Search code examples
performancecassandrawhere-clausecassandra-3.0tombstone

Do tombstones in Cassandra slow down queries even when not selected with where clause


If I have a single partition with 100'000 deleted rows in one cluster followed by a second cluster in the same partition with no deleted rows, will the performance of doing a SELECT * FROM example_table WHERE partition=that_partition AND cluster=the_second_cluster be affected by the tombstones present in the_first_cluster?

I'm expecting that if the retrieval of row sets with a where clause is constant then Cassandra will just jump past all of the tombstones to the second cluster, but I don't understand how the where clause finds the correct row so I don't know if this is the case and I didn't manage to find anything online that could enlighten me.

// Example table
CREATE TABLE example_table (
  partition TEXT,
  cluster TEXT,
  value BLOB,

  PRIMARY KEY (partition, cluster);

// Example layout of rows in a table
partition      |cluster            |value
that_partition |the_first_cluster  |some_value1 // Deleted, a tombstone
that_partition |the_first_cluster  |some_value2 // Deleted, a tombstone
... 99'997 more similar tombstone rows
that_partition |the_first_cluster  |some_value  // Deleted, a tombstone
that_partition |the_second_cluster |some_valueA // Not a tombstone
that_partition |the_second_cluster |some_valueB // Not a tombstone
... no tombstones in the_second_cluster

Solution

  • A lot of tombstones on a partition will impact performance significantly IF its included in the result. A good write-up https://www.datastax.com/dev/blog/cassandra-anti-patterns-queues-and-queue-like-datasets talks about it. Depending on the query, it may end up reading all 100,000 tombstones, and also possibly the original data if on a different sstable to satisfy the query. That generates a lot of garbage on the heap and will effect the JVMs GC along with a significant amount of CPU and IO for a single query.

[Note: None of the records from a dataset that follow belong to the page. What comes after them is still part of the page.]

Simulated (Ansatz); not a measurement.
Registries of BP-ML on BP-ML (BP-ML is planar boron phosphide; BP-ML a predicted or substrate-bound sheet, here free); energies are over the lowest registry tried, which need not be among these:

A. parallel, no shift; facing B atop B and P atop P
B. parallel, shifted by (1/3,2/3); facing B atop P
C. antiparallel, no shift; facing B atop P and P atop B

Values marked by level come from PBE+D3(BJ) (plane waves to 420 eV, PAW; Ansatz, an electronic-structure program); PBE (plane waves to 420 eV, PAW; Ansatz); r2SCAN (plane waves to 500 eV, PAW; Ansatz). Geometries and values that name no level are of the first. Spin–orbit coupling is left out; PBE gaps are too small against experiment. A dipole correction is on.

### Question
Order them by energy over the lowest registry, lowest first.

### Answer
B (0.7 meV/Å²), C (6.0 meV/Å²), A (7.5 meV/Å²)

    However if the tombstones are point deletes and not range tombstones, and your query goes directly to the partition + clustering of a key not deleted you will be Ok. It's a fine line though and I would recommend not attempting it (what if someone tries reading it out of app as a ops/test task? It could cause long GCs and negatively impact cluster). Range tombstones kept in the partition index are deserialized as part of reading where to jump to to get within the column index size of the row, so even if not directly reading them it can still significantly impact allocation rate depending on how your tombstone was inserted.

    There is a tombstone warn/failure threshold in cassandra.yaml that is set so it will let you know if your query is hitting them but it can be hard to tell until you hit failure point and queries die since just reported in logs.

    I would recommend you time box your partitions to limit number of tombstones in each one.